Shareholders of Greece’s Alpha Bank approved a convertible bond issue to be placed with Credit Agricole as part of a deal to take over the French lender’s ailing Greek unit, Emporiki Bank.
They also empowered management on Thursday to make other bond and share issues to help raise the bank’s capital in line with the terms of the recent international bailout of Greece.
The convertible bond issue of up to 150 million euros will be privately placed with Credit Agricole under an agreement Alpha clinched in October to buy Emporiki.
Credit Agricole took a 2-billion-euro loss on the sale of loss-making Emporiki as it decided to pull out of economically troubled Greece.
Credit Agricole was the most exposed to Greece among French banks, which have spent the past year slashing investments there after an expansion spree during the boom times.
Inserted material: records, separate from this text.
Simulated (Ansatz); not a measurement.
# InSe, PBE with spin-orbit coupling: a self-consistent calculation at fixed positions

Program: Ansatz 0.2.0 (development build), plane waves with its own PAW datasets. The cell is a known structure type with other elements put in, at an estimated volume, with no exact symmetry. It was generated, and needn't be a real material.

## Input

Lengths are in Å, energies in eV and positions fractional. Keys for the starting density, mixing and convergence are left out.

The shareholders also approved additional rights offerings and convertible bond issues to support the bank’s recapitalization next year.
No amounts or terms were set. Battered by rising loan impairments and losses from a sovereign debt swap in March this year, Greece’s viable banks will have to be recapitalized to restore their capital adequacy core Tier 1 ratio to at least 9 percent.
Greece and its international lenders have earmarked 50 billion euros from the country’s 130-billion-euro bailout to recapitalize viable banks and wind down others.
Under the plan, banks will have to issue new shares to achieve a core Tier 1 ratio of at least 6 percent and contingent convertible bonds, or CoCos, to boost it to 9 percent by end-April next year.
Alpha, Greece’s No 3 bank by assets, reported a loss of 711.8 million euros in the nine months to end-September.
It disclosed that its total recapitalization need as set by the central bank is 4.6 billion euros.